Wednesday, March 3, 2010

Lovecraft and his circle

There is deep pleasure in reading Lovecraft and the Lovecraft-derived stories by people like Clark Ashton Smith, Frank Belknap Long, and August Derleth.

I have been thinking all day about these two sentences from Derleth's story "The Dweller in Darkness", which strike me as particularly fine:

Who was the Blind Faceless One but Nyarlathotep? Certainly not Shub-Niggurath, the Black Goat of a Thousand Young.

Certainly not!

4 comments:

Generic said...

You've been thinking about it all day? Please share!

Tulkinghorn said...

What, for example, does the phrase "Goat of a Thousand Young" mean?

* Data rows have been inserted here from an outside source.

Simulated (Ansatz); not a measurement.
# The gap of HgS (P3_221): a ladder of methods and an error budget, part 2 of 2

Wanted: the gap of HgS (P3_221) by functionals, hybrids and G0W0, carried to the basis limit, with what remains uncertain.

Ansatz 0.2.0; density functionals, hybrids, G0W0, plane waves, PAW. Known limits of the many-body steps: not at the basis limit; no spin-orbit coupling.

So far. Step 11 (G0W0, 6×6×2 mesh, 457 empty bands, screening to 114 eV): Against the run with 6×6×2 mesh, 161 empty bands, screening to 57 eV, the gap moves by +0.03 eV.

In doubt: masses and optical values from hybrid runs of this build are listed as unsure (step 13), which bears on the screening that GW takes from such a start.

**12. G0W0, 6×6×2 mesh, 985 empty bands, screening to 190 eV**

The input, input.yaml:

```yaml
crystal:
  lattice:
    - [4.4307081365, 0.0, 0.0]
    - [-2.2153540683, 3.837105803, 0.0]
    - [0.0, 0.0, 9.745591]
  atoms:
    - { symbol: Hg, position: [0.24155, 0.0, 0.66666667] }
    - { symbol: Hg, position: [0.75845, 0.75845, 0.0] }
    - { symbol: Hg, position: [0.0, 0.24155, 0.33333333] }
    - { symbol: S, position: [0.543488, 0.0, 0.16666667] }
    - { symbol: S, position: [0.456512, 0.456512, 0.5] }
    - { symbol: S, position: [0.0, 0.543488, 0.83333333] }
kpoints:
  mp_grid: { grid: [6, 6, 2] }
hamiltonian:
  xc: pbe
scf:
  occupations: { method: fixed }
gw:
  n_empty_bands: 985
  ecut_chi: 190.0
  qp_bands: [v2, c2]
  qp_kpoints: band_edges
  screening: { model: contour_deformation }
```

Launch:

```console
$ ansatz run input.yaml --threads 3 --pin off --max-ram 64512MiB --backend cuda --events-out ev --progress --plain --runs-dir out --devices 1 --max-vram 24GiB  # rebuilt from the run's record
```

And what could possibly be the problem in figuring out who the Blind Faceless One is?

And why was there even an issue of mis-identification with Shub-Niggurath? Does Shub-Nigurath look like the Blind Faceless One? Does he have a face? Is he blind?

Tulkinghorn said...

I am reminded of a famous passage in Swanns Way where the narrator's friend Bloch expresses the following opinion about a couple of lines of Racine:

"I am bound to admit, nevertheless," he added graciously, "that ... even the man Racine, did, once in his life, compose a line which is not only fairly rhythmical, but has also what is in my eyes the supreme
merit of meaning absolutely nothing. One is

_La blanche Oloossone et la blanche Camire_,

and the other

_La fille de Minos et de Pasiphaƫ_."

Christian Lindke said...

As Lovecraft wrote in a poem to his friend Frank Belknap Long when he sent him a copy of Swann's Way as a gift.

"Ingenuous Age once more essays to find / A proper Gift for Youth's sophistick Mind, / Well tho' he know how bootless 'tis to send / Aught that his own old Head can comprehend."

"Of Wit and Beauty keeps discreetly chary, / And forfeits Sense to be contemporary."